In the US, politicians have spent countless billions in taxpayers’ money on military aid for Ukraine. The money goes to the defence industry to produce weapons to send to Ukraine. The defence industry then contributes hearty donations to the politicians’ campaign funds. War’s a racket, and so’s this one.

Revolution of Dignity or Violent Far Right Coup?

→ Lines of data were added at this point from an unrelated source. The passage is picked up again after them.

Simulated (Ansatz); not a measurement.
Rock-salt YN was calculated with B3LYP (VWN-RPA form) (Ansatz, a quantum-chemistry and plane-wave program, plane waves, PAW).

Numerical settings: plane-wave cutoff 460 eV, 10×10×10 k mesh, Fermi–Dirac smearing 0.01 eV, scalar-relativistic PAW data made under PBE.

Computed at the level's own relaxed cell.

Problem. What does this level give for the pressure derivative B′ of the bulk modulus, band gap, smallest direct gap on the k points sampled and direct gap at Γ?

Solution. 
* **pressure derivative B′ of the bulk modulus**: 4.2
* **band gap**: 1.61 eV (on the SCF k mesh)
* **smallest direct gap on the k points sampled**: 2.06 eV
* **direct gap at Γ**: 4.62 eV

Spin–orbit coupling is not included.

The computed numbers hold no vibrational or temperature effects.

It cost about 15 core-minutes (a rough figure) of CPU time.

Which brings us to the second provocation that led to the current conflict. You may remember the Ukrainian crisis of 2014 which set the scene for recent events. The president of Ukraine, Viktor Yanukovych, was toppled and fled for his life after a violent revolution. Many Ukrainians call this event the Revolution of Dignity. Others called it an American backed far right coup that instigated a wave of Russophobic legislation. It’s undoubtedly true that many of the battalions fighting to topple Yanukovych had neo-Nazi connections.[v]

Torchlight parade in Kiev celebrating Ukrainian national hero and Nazi Stepan Bandera

After the events of 2014, the breakaway pro-Russian republics of Donetsk and Luhansk endured regular bombing as Kiev launched a vicious ‘anti-terrorist’ campaign, causing many thousands of civilian deaths.  The images of casualties and bombed out buildings we’ve seen over the course of the conflict in Ukraine are shocking and horrific. But Russians had been seeing similar images of what Ukrainian forces have inflicted on Russians and Russian speakers in the breakaway republics for years. The Minsk II agreement, agreed by Russia and Ukraine, France and Germany and ratified by the United Nations, was designed to end this conflict. The Ukrainian government couldn’t or wouldn’t implement it.  France and Germany have since admitted that they too had no intention of honouring this peace plan. It was simply an exercise to buy time to arm Ukraine.[vi]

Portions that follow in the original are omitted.